BIRDSBORO PA – A family-owned regional tire and automotive business, which marked its 40th anniversary this year, started from a simple idea that came to its founder as he worked a full-time job in the former Firestone tire plant on Armand Hammer Boulevard in Lower Pottsgrove (PA) Township.
Today, Birdsboro-based CJ’s Tire & Automotive Services operates 12 retail stores throughout southeastern Pennsylvania; a separate automotive parts franchise, called “Mighty Auto Parts,” serving four counties; and an e-commerce division. Ironically, it also includes a wholesale division that occupies 80,000 square feet of space in a township industrial park that was once home to Firestone itself.
But Paul “Skip” Levengood Sr. says he didn’t envision that kind of growth in spring 1971, when the company began as “C&J Tire.” He had something far more basic in mind: earning a living by treating customers better than he felt he was being treated.
Too many area tire dealerships back then had bad reputations, Levengood said Wednesday (Dec. 28, 2011). He considered himself a victim of some of them. He’d been working as a tire builder in the Firestone plant since the early 1960s, and like everyone else occasionally replaced a tread or two on the family vehicle. Lousy customer service from vendors was a common complaint.
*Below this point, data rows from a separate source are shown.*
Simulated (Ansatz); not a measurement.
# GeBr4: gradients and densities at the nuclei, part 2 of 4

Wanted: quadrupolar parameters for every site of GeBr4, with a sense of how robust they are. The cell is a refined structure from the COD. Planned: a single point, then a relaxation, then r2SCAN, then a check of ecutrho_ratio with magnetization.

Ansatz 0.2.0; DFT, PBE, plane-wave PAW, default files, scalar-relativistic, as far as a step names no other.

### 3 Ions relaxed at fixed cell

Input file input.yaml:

“I knew I could give better service than what I was receiving at these places. I didn’t want to gouge customers and I was tired of being treated poorly,” Levengood said. “So I decided to open my own store.”
He had help, of course. Levengood, his wife Judy, and a partner and his wife, Carol, combined efforts to launch their store – with its name, C&J, taken from the women’s first initials – inside a converted boat shop in Birdsboro.
The early going was rough, even “tumultuous,” Levengood recalled. The four struggled to keep the business afloat. Levengood would work at the tire plant, while his partner operated their retail store. When his shift was over, Levengood headed to the shop and finished the day’s business, often working well into the evening.
In time, although the store was still small, it was “doing a decent business.” However, differences arose in the partnership, Levengood claimed, that took their toll on the operation and its customers. It “couldn’t survive with a split personality,” he figured, and made an offer to buy out his partner.
It was a barely affordable proposition, according to Levengood, that “took every dollar” the couple had. So in addition to the Firestone job and running the shop, he picked up additional hours as a bouncer at a local night club. He and Judy spent nights and weekends managing the tire inventory, paying the bills, and balancing their books.
More adversity struck shortly after the buyout was completed. Burglars ransacked the fledgling business in the middle of the night, Levengood said, stripping the store of most of its assets and just about every tire in inventory. That forced him to work “creatively” with suppliers, he joked.
The business survived, even thrived, and by 1973 Levengood reports he left his job at Firestone and immersed himself full-time into C&J Tire. Slightly more than a year later, the store celebrated its first year “in the black.”
In 1991, C&J Tire evolved into CJ’s Tire & Automotive, and Levengood opened a second location in West Lawn PA, outside Reading. That was followed with locations in New Holland (1993), and Lititz (1994). The wholesale division was also taking root as a regional tire distributor. More family members got involved, too.
“Tires are a commodity, so it’s up to us to show our customers how and why we’re different,” explains son Paul Levengood Jr. “Our formula is really pretty simple. We emphasize that it’s not about who is right, it’s about what is right. Taking care of the customer, hiring people with very high morals, and treating both customers and employees like they are family is what we are all about.”
From just four employees in 1971, CJ’s now employs more than 200 full and part-time sales people, tire and auto technicians, managers and administrative staffers.
As it looks ahead to 2012, the Levengoods said their company plans to open another two retail stores by June; locally, it already operates stores in Limerick, North Coventry, Kimberton and, naturally, Birdsboro. It’s also re-styling several showrooms to make them more functional and comfortable, revising its websites, and taking a new approach to marketing.
All of it, the elder Levengood noted, is to ensure that people who patronize his business feel like they got value for their money … the same feeling he craved four decades ago.